The quaint ding-ding of tram bells has become an everyday sound in Edinburgh in recent weeks, as novice tram drivers practise navigating the vehicles through busy city streets.

It is a sound many of the capital's long-suffering residents thought they would never hear, so long have been the delays and so great the mismanagement of this project.

When the trams finally start carrying passengers tomorrow, more than three years later than first promised, residents are likely to feel a mixture of curiosity, excitement and sheer relief that they can finally put the fiasco of the building phase behind them. Natural as that sentiment is, however, there is still a strong case for a public inquiry into what went wrong with the project.

The benefits of such an inquiry are clear. It would not be an exercise primarily in apportioning blame, though identifying who took which decisions would come into it; it would be about learning lessons so that other local authorities and public bodies undertaking big infrastructure projects do not make the same mistakes.

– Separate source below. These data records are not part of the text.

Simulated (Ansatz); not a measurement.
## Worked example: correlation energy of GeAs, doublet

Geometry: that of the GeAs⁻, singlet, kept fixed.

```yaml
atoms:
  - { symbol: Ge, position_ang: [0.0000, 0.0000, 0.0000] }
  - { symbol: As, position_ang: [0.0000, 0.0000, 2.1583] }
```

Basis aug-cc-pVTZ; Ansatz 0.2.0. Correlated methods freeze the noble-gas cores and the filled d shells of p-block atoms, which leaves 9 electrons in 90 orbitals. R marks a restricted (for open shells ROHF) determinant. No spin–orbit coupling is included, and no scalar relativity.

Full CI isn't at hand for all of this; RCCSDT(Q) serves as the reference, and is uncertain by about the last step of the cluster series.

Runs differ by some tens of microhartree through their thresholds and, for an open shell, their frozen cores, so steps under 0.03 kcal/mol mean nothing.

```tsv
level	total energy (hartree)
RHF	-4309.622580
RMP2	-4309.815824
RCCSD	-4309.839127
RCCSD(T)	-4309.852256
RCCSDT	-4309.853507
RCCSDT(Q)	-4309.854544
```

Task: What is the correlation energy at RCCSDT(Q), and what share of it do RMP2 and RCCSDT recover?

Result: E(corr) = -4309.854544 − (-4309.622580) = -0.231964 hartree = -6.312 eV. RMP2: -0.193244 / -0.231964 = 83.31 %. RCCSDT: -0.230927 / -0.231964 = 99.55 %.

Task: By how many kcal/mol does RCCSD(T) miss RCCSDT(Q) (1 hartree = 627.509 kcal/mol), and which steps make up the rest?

The original plan was for trams to run from Edinburgh airport to the west of the city, past Haymarket, through the city centre and down through Leith to the waterfront at Newhaven, at a cost of £545m, to come into service in 2011. The reality is a much truncated network that stops at York Place, to the east end of Queen Street in the city centre, cost £776m and is only just opening now. Was the bitter conflict between the council's arm's-length Transport Initiative Edinburgh (TIE), and the contractors' consortium, avoidable; how well run was TIE; can anything be learned from the way the council's legal agreements with the contractors were drawn up; how effective was council oversight of the project; should the Scottish Government have offered more assistance with the project and taken a bigger role in overseeing it at an earlier stage; and are local authorities appropriate bodies to commission and oversee such huge infrastructure projects if they have no previous experience of doing so? These questions need to be answered.

The latest push for an inquiry, involving an online public campaign and petition, comes as it has emerged that Edinburgh City Council could consider legal action against TIE - a move which, if taken, could delay any public inquiry by years. The Scottish Government is supportive of an inquiry, even though few of the players involved, whether councillors, council officials, contractors, Government ministers or officials, are likely to emerge from it smelling of roses.

Whether ministers will maintain their backing for an inquiry in the face of protracted further delay is another question. But the prospect that this embarrassing mess could pass by in a fug of confusion, claim and counter-claim, without any clear picture emerging of what went wrong, is depressing. Public infrastructure projects will always be subject to delays and overspends if efforts are not made to make them more efficient, a process that has to begin with learning the lessons of past failures.